/
Item/instance database performance suggestions

Item/instance database performance suggestions

High level suggestions

Partitioning

A table can be partitioned along one or more columns with a variety of strategies. A good rule of thumb is to target approximately 1-2M rows per partition. Ideally there will be roughly an even distribution between tables. For evenly partitioning a table with randomly distributed keys, the ideal strategy is to use hash partitioning.

Hash partitioning is implemented in terms of a modulus and a remainder. A simple scalable strategy for managing partitions is to base the modulus on a power of 2 and create a partition for each value less than the modulus.
This allows for a reasonable scaling potentially up to billions of rows and simplifies the process of scaling the number of partitions up or down. Ideally, there would be an independent mechanism for configuring the exponent for each tenant and possibly each table.

For example, the trivial case is if the exponent of the modulus for an instance table is 0, it will have a modulus of 1, which means there will be a single partition with a remainder of 0

Table creation

The DDL for the `instance` table will be consistent regardless of partition count and might look like:

create table instance
(
    id uuid not null primary key,
    jsonb jsonb not null,
    creation_date timestamp,
    created_by text,
    instancestatusid uuid
        constraint instancestatusid_instance_status_fkey
        references instance_status,
    modeofissuanceid uuid
        constraint modeofissuanceid_mode_of_issuance_fkey
        references mode_of_issuance,
    instancetypeid uuid
        constraint instancetypeid_instance_type_fkey
        references instance_type
) partition by hash(id);

As a convention the name of the partition might be of the form

<parent_table_name>_<modulus>_<remainder.

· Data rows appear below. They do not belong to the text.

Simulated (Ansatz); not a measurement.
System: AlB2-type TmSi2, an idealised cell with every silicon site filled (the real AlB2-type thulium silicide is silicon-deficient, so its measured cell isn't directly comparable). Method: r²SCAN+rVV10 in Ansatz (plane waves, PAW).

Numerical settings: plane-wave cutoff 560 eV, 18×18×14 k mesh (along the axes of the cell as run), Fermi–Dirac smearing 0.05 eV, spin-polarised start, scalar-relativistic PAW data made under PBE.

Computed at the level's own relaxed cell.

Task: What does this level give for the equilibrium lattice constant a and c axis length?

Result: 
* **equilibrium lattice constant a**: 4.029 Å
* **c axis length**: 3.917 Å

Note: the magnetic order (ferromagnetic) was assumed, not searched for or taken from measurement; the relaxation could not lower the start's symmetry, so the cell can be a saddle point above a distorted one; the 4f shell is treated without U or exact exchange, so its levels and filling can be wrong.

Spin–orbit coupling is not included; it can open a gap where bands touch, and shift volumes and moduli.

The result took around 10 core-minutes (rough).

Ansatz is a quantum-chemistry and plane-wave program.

For the trivial case of modulus 0, the partition would look like

create table instance_1_0 partition of instance for values with (modulus 1, remainder 0);


In the sample dataset, there are a number of tables that would benefit from partitioning. For example

  • item  has 23901856  rows
  • instance  has 22618027 rows
  • holdings_record has 23901856 rows

Based on a target of 1-2M rows per partition table and a power of 2 partitioning strategy, the ideal number of partitions for each table would be based on an exponent of 4, yielding 16 partitions. This would result in ~1.4M rows for each partition table for all three tables.

Presumably, these 3 tables are joined together frequently, so it makes sense to partition along the same value in order to allow the planner to pick the correct partitions on common joins.  Unfortunately, there is not a common value between these three tables.